WLOG assume an ordering. Say $a_1\ge a_2\ge \cdots \ge a_n$ and $b_1\ge b_2\ge \cdots \ge b_n$. Now we induct on $n$. Clearly, $n=1$ is trivial. Now we come to proving the inductive step. We have some cases. Case-1: $b_n\le a_n$. Then by induction there is a $1\le k\le n-1$ for the set of $2n-2$ reals excluding $b_n,a_n$ such that : ${\sum_{i=1}^{n-1} |b_i-a_k| \ge \sum_{i=1}^{n-1}|a_i-a_k|}$ And we have $b_n\le a_n\le a_k$ hence $|a_n-a_k|\le |b_n-a_k|$ thus see that $a_k$ works for $2n$ as well. Case-2: $a_1\le b_1$ Then there is $2\le k\le n$ such that $\sum_{i=2}^{n}|a_i-a_k|\le \sum_{i=2}^{n}|b_i-b_k|$ and we also have $a_k\le a_1\le b_1$ hence $|a_1-a_k|\le |b_1-b_k|$, and thus we are done for this case also. Case-3: For all $i$, $a_n\le b_i\le a_1$ Let $\sum_{i=1}^{n}|a_i-x|=f(x)$ and $\sum_{i=1}^{n}|b_i-x|=g(x)$. See that $f(a_1)+f(a_n)=g(a_1)+g(a_n)=n(a_1-a_n)$. Now suppose $f(a_1)>g(a_1),f(a_n)>g(a_n)$ then we reach a contradiction then there is $1\le k\le n$ such that $f(a_k)\le g(a_k)$ in this case here $k=1$ or $n$. Thus proved in all cases.$\blacksquare$

Suppose that $ a_1 \le a_2 \le ... \le a_n $ and $ b_1 \le b_2 \le ... \le b_n $ Now, notice that $ |a_i-a_1|+|a_i-a_n|=a_n-a_1 \le |b_j-a_1|+|b_j-a_n| $ for $ 1\le i,j \le n $ (by using triangle inequality) Therefore, the statement must be true for $ k=1 $ or $ k=n $.
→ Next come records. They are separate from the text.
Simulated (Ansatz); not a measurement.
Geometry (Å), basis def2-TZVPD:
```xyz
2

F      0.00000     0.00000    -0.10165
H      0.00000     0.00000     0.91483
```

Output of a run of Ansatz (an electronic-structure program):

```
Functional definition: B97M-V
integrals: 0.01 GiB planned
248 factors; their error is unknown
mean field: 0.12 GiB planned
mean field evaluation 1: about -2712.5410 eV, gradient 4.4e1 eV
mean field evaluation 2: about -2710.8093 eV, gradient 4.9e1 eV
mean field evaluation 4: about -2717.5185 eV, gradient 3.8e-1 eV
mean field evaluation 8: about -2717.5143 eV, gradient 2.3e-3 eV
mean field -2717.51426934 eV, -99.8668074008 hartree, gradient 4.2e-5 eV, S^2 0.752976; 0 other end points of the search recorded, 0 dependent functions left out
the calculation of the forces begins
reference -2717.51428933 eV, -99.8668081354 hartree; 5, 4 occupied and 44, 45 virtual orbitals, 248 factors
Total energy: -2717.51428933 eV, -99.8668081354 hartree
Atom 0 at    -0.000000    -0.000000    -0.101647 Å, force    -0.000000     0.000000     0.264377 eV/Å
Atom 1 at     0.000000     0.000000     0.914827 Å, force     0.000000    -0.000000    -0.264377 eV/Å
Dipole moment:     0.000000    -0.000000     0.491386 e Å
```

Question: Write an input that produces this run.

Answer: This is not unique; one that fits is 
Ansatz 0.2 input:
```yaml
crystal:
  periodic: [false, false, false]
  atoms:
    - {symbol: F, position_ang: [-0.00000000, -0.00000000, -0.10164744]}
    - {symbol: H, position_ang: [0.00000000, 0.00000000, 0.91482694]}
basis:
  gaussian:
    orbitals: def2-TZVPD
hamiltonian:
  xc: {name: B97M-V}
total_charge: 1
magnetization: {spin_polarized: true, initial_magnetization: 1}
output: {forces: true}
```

Yes.To be more precise if $a_s,a_l$ be the smallest and largest of the $a_i$'s and $b_s,b_l$ be the smallest and largest of the $b_i$'s then $|a_l-a_i|+|a_i-a_s|=a_l-a_s \le |b_i-a_l|+|b_i-a_s|$.Summing over all $i$ we get $\sum_{i=1}^{n}{|a_i-a_l|}+\sum_{i=1}^{n}{|a_i-a_s|} \le \sum_{i=1}^{n}{|b_i-a_l|}+\sum_{i=1}^{n}{|b_i-a_s|}$.Thus $k=s$ or $k=l$.